The day was particularly cathartic for the Vols' passing game because of some earlier struggles.
In his first season as starting quarterback after the Peyton Manning era ended, Martin had been inconsistent, completing nine of 26 passes in the season opener against Syracuse. Two weeks later, he was 7-of-20 in a win over Florida.
At South Carolina, he was essentially perfect. Martin finished the day 23-of-24 for 315 yards with four touchdowns. His scoring strikes went to his top three targets: Peerless Price, Jermaine Copeland and Cedrick Wilson.
"They closed ranks around him when he wasn't throwing the ball particularly well earlier in the year," Fulmer wrote. "After the South Carolina game, they rejoiced with their quarterback in whom they had always believed on this record-setting day. And so did I. We had climbed one more rung on the ladder."

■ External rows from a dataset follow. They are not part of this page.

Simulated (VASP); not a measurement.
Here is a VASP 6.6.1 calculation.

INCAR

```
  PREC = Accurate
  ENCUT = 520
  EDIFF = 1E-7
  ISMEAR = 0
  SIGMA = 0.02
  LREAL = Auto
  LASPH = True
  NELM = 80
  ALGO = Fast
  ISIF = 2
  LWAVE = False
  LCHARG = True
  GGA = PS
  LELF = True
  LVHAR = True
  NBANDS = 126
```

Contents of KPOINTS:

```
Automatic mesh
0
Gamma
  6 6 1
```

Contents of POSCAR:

Tennessee's defense continued its epic campaign against the Gamecocks. The Vols held South Carolina scoreless until the fourth quarter, when a comeback was out of reach for the hosts and the visitors had put their reserves in action.
With a marquee matchup against the top-10 Arkansas Razorbacks waiting in two weeks, Fulmer felt concern leading up to the South Carolina game. Tennessee also had to play the University of Alabama at Birmingham before facing Arkansas. Nonetheless, Fulmer sensed external attention shifting prematurely toward the game against the Razorbacks.
"In the locker room after the game, I told our players that I had challenged them not to look past South Carolina and to play at their highest level, and they responded like champions," Fulmer wrote. "I let Tee know how proud I was of not only him, but also our receivers and offensive line that helped him complete all those throws in a row. I told our team that they had been practicing and playing like champions and not to forget how they got to be 7-0 — by taking it one day at a time."